A psychopath (Kip Niven) leaves a trail of bodies on his way to a New Year's Bash celebration hosted by popular VJ Diane Sullivan (Roz Kelly). Will she still be alive at the stroke of midnight?
Now, I say re-watched, but I remembered very little of it, as this was another title that I saw through Elvira's Movie Macabre in the early nineties. As far as eighties slashers go, this is pretty low on the totem pole. The movie featured very little gore, was overly convoluted at times, and seemed to often forget that it is a slasher, like when the killer suddenly decided to start wearing a mask well into the last reel.
|Black Christmas styles!|
Having said that, New Year's Evil does have some entertaining qualities. The theme song was so catchy that the filmmakers decided to use it in its entirety a total of three times. The depiction of “New Wave Rock” culture was pretty laughable, as seen when the band was playing some weird blues-y riff and the crowd basically looked they were moshing to a ballad. It was also pretty amusing to see them try and fill the venue with thirty or so extras. You can actually hear the echoing emptiness of the room as they shuffle around.
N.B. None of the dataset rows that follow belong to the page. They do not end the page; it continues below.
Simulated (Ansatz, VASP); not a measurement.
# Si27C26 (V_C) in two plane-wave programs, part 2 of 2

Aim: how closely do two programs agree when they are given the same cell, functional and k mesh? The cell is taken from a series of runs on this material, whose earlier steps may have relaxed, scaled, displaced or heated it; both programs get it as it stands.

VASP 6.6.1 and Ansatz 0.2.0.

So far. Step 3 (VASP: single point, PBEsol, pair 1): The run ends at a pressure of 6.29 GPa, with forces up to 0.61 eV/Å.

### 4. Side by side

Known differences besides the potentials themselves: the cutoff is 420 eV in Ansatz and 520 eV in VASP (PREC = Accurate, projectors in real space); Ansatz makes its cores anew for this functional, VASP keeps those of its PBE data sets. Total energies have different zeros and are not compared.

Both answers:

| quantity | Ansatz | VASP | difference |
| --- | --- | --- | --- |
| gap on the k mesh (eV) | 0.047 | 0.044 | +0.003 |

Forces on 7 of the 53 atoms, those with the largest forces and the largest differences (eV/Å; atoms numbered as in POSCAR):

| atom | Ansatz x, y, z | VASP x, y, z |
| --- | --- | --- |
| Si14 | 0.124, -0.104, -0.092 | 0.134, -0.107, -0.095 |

I think the filmmakers were trying to create another slasher icon by naming him Evil, but he's actually kind of shit at his vocation. I admit that the idea of a guy who kills people every hour leading up to New Year's Eve – representing each time zone – was pretty cool, but the closer he got, the more he started mucking things up. I suppose I should say SPOILER here, but do you really give a shit? By the time he reached Diane Sullivan, and it was revealed that he was, in fact, her husband – I wonder if Nightmares in A Damaged Brain scooped this twist from here – the gig was pretty much up.
He proceeded to spew out some misogyny just before the cops showed up and he threw himself (or at least a poorly disguised mannequin) off the roof. The movie then ends with her son Derek (Grant Kramer), who has spent most of the running time doing all sorts of weird stuff with pantyhose, picking up where his father left off. As you would.
|We need to talk about Derek.|
In complete contrast to the films of today, almost everybody in the movie is played by someone who is older than they should be. I think in that regard I prefer it the way it is today. It also had a scene in a Drive-In and I always like those. If I'm not mistaken, the movie playing may have been footage from an earlier Cannon release (The Lady In Red Kills Seven Times). There's a bit of free trivia for you. New Year's Evil isn't great, but it's serviceable, much like a lot of the horrors that were being churned out by this point in the early eighties.